How did we get here? Why were 1,400 slots built for a market that required three times as many? And if the initial 1,400 slots took seven years to be completed, what should we expect for the additional 2,500 to 3,000 now needed? The history of this project offers some answers – and a call to moderate optimism.
Seven years of announcements before the first stakes
The relocation project for Dantokpa was born in 2018 from a program to modernize markets launched by President Patrice Talon, which planned the construction of 35 modern markets across the entire national territory. Dantokpa, presented as “the largest market in West Africa,” was its centerpiece.

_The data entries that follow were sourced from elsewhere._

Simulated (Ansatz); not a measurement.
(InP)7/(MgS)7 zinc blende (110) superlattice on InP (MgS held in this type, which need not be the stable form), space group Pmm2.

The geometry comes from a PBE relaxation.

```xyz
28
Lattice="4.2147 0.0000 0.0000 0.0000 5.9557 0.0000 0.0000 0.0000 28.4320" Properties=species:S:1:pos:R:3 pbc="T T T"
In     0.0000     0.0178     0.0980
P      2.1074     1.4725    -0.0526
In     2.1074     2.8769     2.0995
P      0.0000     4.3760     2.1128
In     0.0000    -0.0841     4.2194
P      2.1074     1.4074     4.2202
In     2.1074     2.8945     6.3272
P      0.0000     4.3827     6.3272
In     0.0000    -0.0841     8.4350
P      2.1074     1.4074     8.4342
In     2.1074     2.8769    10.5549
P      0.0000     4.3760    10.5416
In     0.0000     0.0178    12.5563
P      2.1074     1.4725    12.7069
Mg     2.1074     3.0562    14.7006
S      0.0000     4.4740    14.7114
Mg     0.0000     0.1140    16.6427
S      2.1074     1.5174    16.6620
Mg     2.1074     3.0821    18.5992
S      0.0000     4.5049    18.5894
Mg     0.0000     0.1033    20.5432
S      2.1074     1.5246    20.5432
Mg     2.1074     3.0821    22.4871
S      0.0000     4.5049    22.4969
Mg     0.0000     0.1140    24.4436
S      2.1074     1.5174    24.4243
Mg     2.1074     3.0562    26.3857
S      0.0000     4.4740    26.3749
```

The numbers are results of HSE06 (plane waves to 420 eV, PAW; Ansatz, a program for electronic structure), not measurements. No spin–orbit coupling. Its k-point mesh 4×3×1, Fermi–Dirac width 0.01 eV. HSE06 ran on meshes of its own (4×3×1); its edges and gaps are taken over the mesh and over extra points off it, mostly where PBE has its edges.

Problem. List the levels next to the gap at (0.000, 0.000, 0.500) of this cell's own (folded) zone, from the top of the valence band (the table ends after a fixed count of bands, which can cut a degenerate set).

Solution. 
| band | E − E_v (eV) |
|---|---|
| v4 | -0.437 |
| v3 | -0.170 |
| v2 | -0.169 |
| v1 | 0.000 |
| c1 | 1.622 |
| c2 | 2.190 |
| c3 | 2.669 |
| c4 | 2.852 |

On paper, the architecture was coherent. Two sites were to absorb the 33 activity sectors and the approximately 20,000 people who depend on the market. The Mathieu Kérékou Commercial Hub – renamed Tokpa Yôyô in March 2026 by the decision of the head of state – would host proximity non-food activities: textiles, leather goods, cosmetics, jewelry. Located on the esplanade of the Friendship Stadium in Kourounou, it was supposed to include 441 shops, 1,013 stands, and 70 restaurants. The Grand Nokoué Agro-Food Hub – renamed Tokpa Daho – was intended for food wholesalers on 168 hectares in Akassato, in the commune of Abomey-Calavi.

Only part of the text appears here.